The first Bulgarians settled in southern Bessarabia at the end of the 18th and beginning of the 19th centuries, at the time of feudal sedition in the Ottoman Empire, and after the Russo-Turkish Wars of the period. Particularly strong waves of emigration emerged after the Russo-Turkish Wars of 1806–1812 and 1828-1829. The settlers came primarily from what is now Thrace - Glavan village, Stara Zagora Bulgaria, but many were also descendants from the western areas of the Bulgarian homelands (as far west as modern-day Albania) but had moved east in and before the 18th century. Alongside the Bulgarians who immigrated to Bessarabia were also a handful of Albanians who also had settled in eastern Bulgaria some time before.

When Russian Armies were reaching and crossing Danube during the Russian-Ottoman Wars, some local Bulgarians supported them. These people were compromised in the eyes of the Ottomans and therefore had a better chance moving to the Russian Empire. The Russian Propaganda also worked to convince Bulgarians to settle in areas recently conquered by them, from which Tatars were removed. Bulgarians settled not only in Bessarabia, but also in the Kherson region.[3]

For the first time, Bulgarian and Gagauzian refugees in Bessarabia are mentioned in 1769. The 1817 census found Bulgarians in 12 Bessarabian villages in the valleys of the Ialpug and Lunga Rivers (Creeks): 482 Bulgarian and Gagauzian families and 38 Romanian families in these 12 villages. The leader of the Bulgarians and Gagauzians was a man referred to as Copceac. Seven of the 12 villages were Gagauzian (Baurci, Beșalma, Ceadîr-Lunga, Chessău, Dezghingea, Gaidar, and Tomai), and 5 were Bulgarian.[3]

After arriving in Bessarabia, Bulgarians and Gagauzians founded their own towns, such as Bolhrad (1819) and Comrat, and around 64 (according to some sources[citation needed]) or 43 (according to other sources[4]) villages. In 1856, after the Treaty of Paris, three counties of southern Bessarabia, Cahul, Bolgrad and Ismail, reverted to the Principality of Moldavia (the United Principalities after 1859). These included the cities of Bolgrad, Ismail and Chilia. Gaguzian settlements centred on Comrat, however, remained in the Russian Empire. A Bulgarian high school (gymnasium), the Bolhrad High School, was founded in Bolgrad (Bolhrad) on June 28, 1858 by the Moldavian authorities of Alexandru Ioan Cuza,[4] which had a positive effect on the development of Bulgarian education and culture, and is in fact the first modern Bulgarian gymnasium.

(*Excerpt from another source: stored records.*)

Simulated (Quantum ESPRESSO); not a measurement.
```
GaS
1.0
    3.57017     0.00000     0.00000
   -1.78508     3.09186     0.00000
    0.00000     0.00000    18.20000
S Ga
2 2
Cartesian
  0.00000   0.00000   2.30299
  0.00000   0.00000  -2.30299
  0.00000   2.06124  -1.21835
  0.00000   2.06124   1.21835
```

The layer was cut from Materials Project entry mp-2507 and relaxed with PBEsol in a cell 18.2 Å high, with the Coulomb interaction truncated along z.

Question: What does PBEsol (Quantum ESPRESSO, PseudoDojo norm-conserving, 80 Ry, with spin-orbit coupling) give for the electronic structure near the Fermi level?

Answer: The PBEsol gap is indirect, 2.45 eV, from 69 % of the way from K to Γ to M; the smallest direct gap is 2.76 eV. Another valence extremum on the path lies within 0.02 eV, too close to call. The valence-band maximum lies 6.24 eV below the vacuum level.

In 1861, 20,000 Bulgarians from the Romanian part of Bessarabia moved to Russia, where they were given land in Taurida Governorate to replace the Nogais who had left what was formerly territory of the Crimean Khanate. Those settlers founded another Bulgarian community—the Tauridan Bulgarians.

After the whole region of southern Bessarabia was incorporated again by the Russian Empire in 1878, the process of Russification grew stronger, as many Bulgarian intellectuals returned to newly established Principality of Bulgaria to help set up the Bulgarian state. The Bulgarian minority was deprived of the rights earned during the Romanian control.

The whole of Bessarabia united with Romania in April 1918, after the Russian Revolution and the collapse of the Russian Empire. In contrast with the previous period of Romanian control, most cultural and educational rights of the Bulgarian minority were not returned, as many Bulgarians underwent Romanianization policies.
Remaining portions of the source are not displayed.